The Republican National Committee is sending Latino outreach directors to swing states with large Hispanic populations as part of a larger effort to win more of the vote, officials announced on Monday.

"We are going to engage Hispanics and Latinos like we've never done before," RNC Chairman Reince Priebus said on a call with reporters.

The state directors will be in place by the end of the month in Nevada, North Carolina, Colorado, Florida, Virginia and New Mexico, the RNC announced. Priebus declined to comment on how much money would be devoted to the effort.

The main pitch: Latinos have been hit hard by the economic recession, and Republicans say President Barack Obama is to blame for not aiding them more.

Priebus said Republicans are also aiming to remind Latino voters that Obama failed to deliver on a campaign promise to pass comprehensive immigration reform in the first year of his presidency, despite a majority in the House and the Senate.

"I would also remind Latino and Hispanic voters who are concerned about this particular issue that you have a president that has either lied or has been so grossly negligent ... with regards to immigration that he shouldn't be trusted," Priebus said.
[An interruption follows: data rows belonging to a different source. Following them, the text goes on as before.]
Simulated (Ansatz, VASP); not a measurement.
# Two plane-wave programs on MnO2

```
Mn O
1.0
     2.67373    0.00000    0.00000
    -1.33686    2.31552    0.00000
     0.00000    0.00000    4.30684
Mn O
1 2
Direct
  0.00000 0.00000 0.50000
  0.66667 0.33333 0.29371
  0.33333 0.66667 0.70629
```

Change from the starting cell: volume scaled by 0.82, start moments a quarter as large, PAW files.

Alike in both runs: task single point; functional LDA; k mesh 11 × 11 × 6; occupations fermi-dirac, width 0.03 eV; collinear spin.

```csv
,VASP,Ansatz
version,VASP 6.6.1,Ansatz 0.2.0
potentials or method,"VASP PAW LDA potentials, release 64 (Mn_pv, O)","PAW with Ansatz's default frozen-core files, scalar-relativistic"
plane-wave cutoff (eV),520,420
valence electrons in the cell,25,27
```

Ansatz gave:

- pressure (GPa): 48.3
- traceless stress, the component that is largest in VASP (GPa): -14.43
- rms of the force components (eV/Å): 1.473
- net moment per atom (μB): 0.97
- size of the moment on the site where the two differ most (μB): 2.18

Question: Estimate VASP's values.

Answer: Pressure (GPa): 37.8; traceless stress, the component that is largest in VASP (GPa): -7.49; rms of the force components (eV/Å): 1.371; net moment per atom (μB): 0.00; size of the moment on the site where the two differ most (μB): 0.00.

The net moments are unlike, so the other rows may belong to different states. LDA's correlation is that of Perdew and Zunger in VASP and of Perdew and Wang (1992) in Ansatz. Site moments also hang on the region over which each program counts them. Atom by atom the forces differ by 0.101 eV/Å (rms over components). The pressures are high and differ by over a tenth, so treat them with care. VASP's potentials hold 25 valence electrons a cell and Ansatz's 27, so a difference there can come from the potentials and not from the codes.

A majority of Latinos disagree with the Republican Party's views on immigration, but Priebus said they should see that the party is trying to engage the issue more.

"I guess generally I think my conclusion would be that it should be a sign to Hispanic and Latino voters that you have a party that is engaging in these conversations in a constructive and intelligent way," he said.

In Florida, where a number of Latinos are Cuban-American and share, in general, different views from Hispanics nationwide, there will be other plans for outreach, Priebus said. But Bettina Inclan, the RNC's director of Hispanic Outreach, said they will not push different messages in Spanish than in English.

Obama For America is also ramping up its Latino voter outreach efforts. The New York Times reported on Monday that the organization is sending workers to Arizona's Hispanic-heavy neighborhoods and colleges to register voters. The state went went red in 2008 for home-state Sen. John McCain, but Democrats are hoping to put it in play in 2012 by focusing on the growing Latino population there.

Priebus said the Obama campaign is "setting up a mirage that somehow Arizona could be an Obama state."

A strong majority of Latinos support Obama over GOP front-runner Mitt Romney, even though approval for Obama has dipped from 58 percent in 2010 to 49 percent in 2011.